AfDB mulls US$3.5bn package for former farm owners

NDAMU SANDU

The African Development Bank (AfDB) said Monday it is  assisting Zimbabwe in setting up a financial $3.5bn debt instrument to compensate former commercial farmers owner, that lost land during the land reform programme.

Zimbabwe is battling to compensate the former farm owners and its proposals to use government securities as compensation have been rejected by the former farm owner who want to be paid now, taking into account the age profile of members of the constituency.

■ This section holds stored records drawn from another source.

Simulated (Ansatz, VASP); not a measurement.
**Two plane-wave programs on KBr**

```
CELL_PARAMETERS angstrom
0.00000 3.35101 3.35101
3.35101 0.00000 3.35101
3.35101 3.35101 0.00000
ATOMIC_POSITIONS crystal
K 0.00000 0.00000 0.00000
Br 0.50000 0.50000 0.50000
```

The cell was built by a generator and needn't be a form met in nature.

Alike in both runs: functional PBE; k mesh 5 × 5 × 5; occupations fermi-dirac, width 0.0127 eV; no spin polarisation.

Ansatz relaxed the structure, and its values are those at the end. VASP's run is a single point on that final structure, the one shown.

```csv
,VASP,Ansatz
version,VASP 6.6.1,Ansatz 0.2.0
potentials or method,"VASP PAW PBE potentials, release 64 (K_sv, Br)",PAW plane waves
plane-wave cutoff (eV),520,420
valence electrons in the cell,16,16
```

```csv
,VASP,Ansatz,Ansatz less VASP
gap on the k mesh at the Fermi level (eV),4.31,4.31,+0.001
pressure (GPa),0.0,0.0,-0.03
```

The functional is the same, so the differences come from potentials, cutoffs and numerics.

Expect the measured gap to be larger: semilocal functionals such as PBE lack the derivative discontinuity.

“We are currently working with the minister of finance, the government of Zimbabwe to develop a financial instrument that could potentially be useful to frontload the mobilisation of US$3.5bn for this compensation,” AfDB president Akinwumi Adesina said at the High Level Debt Resolution Forum in the capital, Harare on Monday.

The AfDB chief was appointed as the champion of Zimbabwe’s arrears and debt resolution process as the country seeks to normalise relations with bilateral and multilateral creditors.

Adesina encouraged the development partner to “work with us on this proposed structure with us”.

“It [financial instrument] will help leverage the capital markets to fund the compensation without adding debt to Zimbabwe,”  he said.

Zimbabwe has set up three working groups on economic reforms, governance reforms and land tenure reforms, compensation of former farm owners and the resolution of BIPPAs.

Zimbabwe is battling to clear close to US$14bn foreign debt as of September 2022, according to official data from the Ministry of Finance and Economic Development.

Of this amount, US$6.3bn are arrears.

Zimbabwe owes US$1.48bn to the World Bank, AfDB (US$671m), the European Investment Bank (US$372m) while the Paris Club and non-Paris Club are owed US$3.55bn and US$2.22bn respectively.

The balance is owed to bilateral creditors, multilateral creditors, blocked funds, Treasury bonds and other creditors.

Zimbabwe’s failure to clear arrears has resulted in the country failing to unlock fresh capital from international funders for more than two decades.

Joaquim Chissano, high level facilitator to the debt resolution process process, exhorted Zimbabwe to implement commitments made in the matrices. He said it was a process that required determination on the part of Zimbabwe.

“In the process of implementing, there are some low hanging fruits to harvest. For instance I refer to the conduct of free and fair elections, the 99-year leases, compensation of former commercial farmers under the Global Compensation Deed, resolution of farms under BIPPAs as well as an SMP [Staff Monitored Programme] to anchor macroeconomic reforms,” Chissano said.